TV content lags behind increase in channels

Television is my first choice medium by a long way. As with most of us, the small screen has captured many enduring moments for me: the moon landing, the space shuttle disaster, Fawlty Towers, beating Holland 4-1 in Euro 96, the funeral of Princess Diana.

As a medium, TV is embarking on its most rapid and fundamental reform as channel capacity multiplies. With this process well underway, what has become clear is that television’s content is not keeping pace with its distribution growth. Despite there being over 75 new channels, viewing has not significantly increased and the perception of multi-channel television is still terrible – no wonder that cable connections are stuck at 22 per cent of homes passed.

More capacity has not, for the most part, brought more choice in television. Major players in this market (BBC/Flextech, Granada and Carlton) are guilty of soaking up the new capacity with slick-looking channels with large marketing budgets that are only re-running old programmes. This waste of capacity would not be tolerated in any other medium, so why multi channel TV?

This brings me on to radio. The two per cent medium with the one per cent attitude we all used to joke. Now radio is a medium that has doubled its market share and is a creative wealth of different stations targeting specific groups of listeners whether with jazz, classical, ethnic, local, soul, talk, Christian or, lately, alternative music with Xfm.

These radio stations have a much closer feel than many of their cable and satellite TV counterparts for what their audiences are looking for. In several cases, they are run by people with a genuine passion, who know their market, and start from the premise of giving listeners what they want.

There is little point throwing a big promotional spend at the problem until you’ve got the product right and found the audience. In marketing speak, it’s a product development issue as much as marketing communications one.

The experience of radio is a model from which multi-channel TV has much to learn. However, radio must be careful – there is a temptation to proliferate current winning formulae such as Virgin and Capital, thereby stifling creative development to the detriment of the listeners.
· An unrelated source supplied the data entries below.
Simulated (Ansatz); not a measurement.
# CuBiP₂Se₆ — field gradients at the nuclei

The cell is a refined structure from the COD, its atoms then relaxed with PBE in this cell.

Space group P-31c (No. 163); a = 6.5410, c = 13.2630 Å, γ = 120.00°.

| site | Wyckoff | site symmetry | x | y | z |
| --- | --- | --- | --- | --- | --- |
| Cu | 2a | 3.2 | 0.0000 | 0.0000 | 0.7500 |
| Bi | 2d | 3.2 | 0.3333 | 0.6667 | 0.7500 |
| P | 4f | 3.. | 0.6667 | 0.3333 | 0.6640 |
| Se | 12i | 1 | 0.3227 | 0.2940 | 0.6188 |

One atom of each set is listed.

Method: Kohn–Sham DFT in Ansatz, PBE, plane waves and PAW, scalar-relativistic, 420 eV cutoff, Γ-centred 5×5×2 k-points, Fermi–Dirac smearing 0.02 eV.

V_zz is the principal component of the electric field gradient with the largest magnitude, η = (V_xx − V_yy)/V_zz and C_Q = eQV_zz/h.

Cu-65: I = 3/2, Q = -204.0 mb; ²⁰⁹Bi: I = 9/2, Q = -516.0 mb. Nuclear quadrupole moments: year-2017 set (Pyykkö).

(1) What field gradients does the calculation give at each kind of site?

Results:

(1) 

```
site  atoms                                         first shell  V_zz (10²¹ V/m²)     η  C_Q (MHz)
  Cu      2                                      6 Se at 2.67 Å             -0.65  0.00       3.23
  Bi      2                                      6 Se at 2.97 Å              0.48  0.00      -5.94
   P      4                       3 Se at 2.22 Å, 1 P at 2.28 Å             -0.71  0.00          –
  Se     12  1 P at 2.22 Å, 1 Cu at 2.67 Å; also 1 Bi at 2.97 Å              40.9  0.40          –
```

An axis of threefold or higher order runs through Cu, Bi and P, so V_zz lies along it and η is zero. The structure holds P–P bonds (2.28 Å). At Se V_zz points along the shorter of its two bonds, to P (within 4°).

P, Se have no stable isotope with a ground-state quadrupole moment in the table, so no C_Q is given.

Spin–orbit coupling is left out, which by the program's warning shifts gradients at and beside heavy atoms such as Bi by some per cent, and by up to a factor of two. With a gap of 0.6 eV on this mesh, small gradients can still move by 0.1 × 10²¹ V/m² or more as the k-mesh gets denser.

Widening this media examination to the magazine market reinforces the argument. Here we have a mature medium whose innumerable titles are sustained through a diversity of product which satisfies the customer. If magazine shelves were being filled with last year’s Cosmo or yesterday’s newspaper, the advertising industry would be up in arms and, more importantly, readers wouldn’t buy them.

The television medium’s future lies in its ability to provide specific groups with specific interest content. Sky Sports has shown the way through giving the viewer genuine extension of choice. We are beginning to see a new era of channel emerging: travel, children’s, financial, food, computers. But where are the rest?

The variety in other media, such as radio, allows customers more choice and advertisers higher levels of targeting. There is no reason why the multi-channel world should not follow suit and offer more choice, not just more channels.